From your question and the comments below that, it would appear that -

  1. Yours is a custom application (product) development shop. You build products for customers as a one-time activity; the customer owns (and might maintain) the product after you deliver it to them.

  2. On occasion, quite often perhaps, the customers come back and ask you to build extensions to their product(s) or perhaps fix defects in them. Since this might happen long after you built the product for them, your team that did it is off and doing other things or worse, they have left your company. Since the customers are paying money, you'd obviously like to do the work and get that money - and of course (continue to) retain a happy customer.

  3. You can't have product-specific teams clearly, since you don't own the products. It is likely you guys work on one technology (.Net or J2EE or Ruby or whatever) - or perhaps multiple technologies, where you have technology-specific teams perhaps?

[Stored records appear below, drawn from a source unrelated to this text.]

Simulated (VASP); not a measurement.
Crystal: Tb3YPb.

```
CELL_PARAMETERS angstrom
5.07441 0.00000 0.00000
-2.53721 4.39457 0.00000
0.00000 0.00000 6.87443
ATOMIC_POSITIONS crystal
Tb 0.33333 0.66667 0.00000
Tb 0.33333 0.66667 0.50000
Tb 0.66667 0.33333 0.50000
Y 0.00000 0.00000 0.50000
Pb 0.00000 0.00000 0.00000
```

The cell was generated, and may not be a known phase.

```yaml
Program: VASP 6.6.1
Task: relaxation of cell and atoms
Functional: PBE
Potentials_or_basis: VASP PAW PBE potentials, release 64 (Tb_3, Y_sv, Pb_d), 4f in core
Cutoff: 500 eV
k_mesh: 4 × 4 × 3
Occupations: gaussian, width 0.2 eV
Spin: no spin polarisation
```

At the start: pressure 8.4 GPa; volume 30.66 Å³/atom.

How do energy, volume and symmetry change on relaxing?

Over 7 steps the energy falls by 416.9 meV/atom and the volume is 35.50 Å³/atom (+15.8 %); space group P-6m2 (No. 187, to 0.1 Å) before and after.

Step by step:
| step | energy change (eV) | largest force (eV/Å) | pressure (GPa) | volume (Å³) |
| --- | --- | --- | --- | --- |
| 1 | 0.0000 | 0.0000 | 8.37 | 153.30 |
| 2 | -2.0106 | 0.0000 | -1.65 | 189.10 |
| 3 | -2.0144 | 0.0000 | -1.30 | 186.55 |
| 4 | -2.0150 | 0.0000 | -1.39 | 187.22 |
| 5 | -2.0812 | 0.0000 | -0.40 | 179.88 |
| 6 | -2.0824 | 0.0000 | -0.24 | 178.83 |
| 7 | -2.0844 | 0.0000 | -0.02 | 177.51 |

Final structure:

The problem you are facing is not just of introducing Agile, you are likely facing challenges around - how to quickly respond to a new project request (making customer commitments), how to form the team which will take up a new project (which of the right-skilled people are most available and/ or by when), how to keep track of the overall work going on at any point of time and finally, how to track and plan for incoming demand. Am I on the right track? I hope so!

One other thing which is important (and it's not clear what your situation is) is what is the size of a typical project? Does it take a couple of days or weeks or months to do a typical sized project - and how many people are needed for an average project? The larger the project, the more it makes sense to form a dedicated project team, the smaller they are, the more likely that each person will handle multiple projects.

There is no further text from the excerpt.